Going To WAR On The Trades Of The GMDM Era- Part 5: 2010
On we go, with our analysis of the trades of the Dayton Moore era as General Manager of the Kansas City Royals. When combined together, the results up until 2010 have not been altogether flattering. As was mentioned in the previous piece, as we get closer in years to the present day, the data becomes less reliable as many of the players involved in these trades are still in the minor leagues so there are no statistics with which to come up with their WAR. Due to the number of trades made in the 2010 year, this year will be split into 2 columns with the next and final piece also including the conclusion to this evaluation. So without any further ado, the GMDM trades of 2010:
May 1, 2010: The Kansas City Royals traded Carlos Rosa to the Arizona Diamondbacks for Rey Navarro (minors).
In 2 forgettable seasons with the Royals, Rosa compiled a 0.3 WAR, which is right around replacement level. He was clearly expendable, and was out of baseball after the 2010 season. Navarro spent last season in Double A Northwest Arkansas, and at best, projects out to be a slick-fielding utility infielder who can’t hit. He will likely spend 2012 in Triple A Omaha. So while Arizona technically wins this trade on WAR, the Royals have a chance to come out on top still.
Rosa: 0.1 WAR with Diamondbacks (2010)
Navarro: 0.0 WAR (has yet to appear for Royals)

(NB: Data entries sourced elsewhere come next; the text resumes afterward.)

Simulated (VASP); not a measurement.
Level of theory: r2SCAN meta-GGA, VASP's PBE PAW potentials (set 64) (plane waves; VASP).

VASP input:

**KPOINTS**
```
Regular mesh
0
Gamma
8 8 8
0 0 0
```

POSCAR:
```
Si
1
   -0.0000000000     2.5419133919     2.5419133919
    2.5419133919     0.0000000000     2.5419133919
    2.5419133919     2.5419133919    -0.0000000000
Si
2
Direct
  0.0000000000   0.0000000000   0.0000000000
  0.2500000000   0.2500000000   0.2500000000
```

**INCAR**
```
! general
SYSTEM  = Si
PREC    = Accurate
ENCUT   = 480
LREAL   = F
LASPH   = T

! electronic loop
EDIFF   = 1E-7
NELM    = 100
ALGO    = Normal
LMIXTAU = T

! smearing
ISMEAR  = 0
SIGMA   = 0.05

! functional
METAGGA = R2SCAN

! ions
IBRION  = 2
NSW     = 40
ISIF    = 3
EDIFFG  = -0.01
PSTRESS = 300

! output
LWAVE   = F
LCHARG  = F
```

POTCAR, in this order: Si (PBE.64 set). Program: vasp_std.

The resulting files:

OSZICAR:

Diamondbacks win trade by 0.1 WAR
July 22, 2010: The Kansas City Royals traded Alberto Callaspo to the Los Angeles Angels of Anaheim for Will Smith (minors) and Sean O’Sullivan.
At the time this trade was made, the consensus was that the Royals sold high on Callaspo and made out well. O’Sullivan was pegged as a solid, young back of the rotation starter, and Smith was a lower level minor leaguer with a little more upside. A year and half later, the consensus is that O’Sullivan isn’t very good, Smith is still a few years away, and Callaspo has continued to be an effective player for the Angels, sporting a stellar .366 OBP and 4.5 WAR (near all-star level) in 2011. However, at the time he was traded, the Royals needed to find a way to get Wilson Betemit in the lineup, and knew they had Mike Moustakas coming up soon, so Callaspo needed to be dealt while his stock was high. While O’Sullivan has shown some flashes, he has been more bad than good. He is however, still just 24 years old so it is possible he could turn the corner and become a useful major league pitcher. Smith is just 22 and pitched at Northwest Arkansas in 2011. He will likely make the jump to Omaha in 2012. He is not currently on the 40-man roster, but is slated to be a non-roster invitee to spring training. Just going by the numbers and the productivity that each team has received at the major league level up to this point, this trade qualifies as the single biggest fleecing of the Dayton Moore era…and not the kind of fleecing you want to see if you’re a Royals fan.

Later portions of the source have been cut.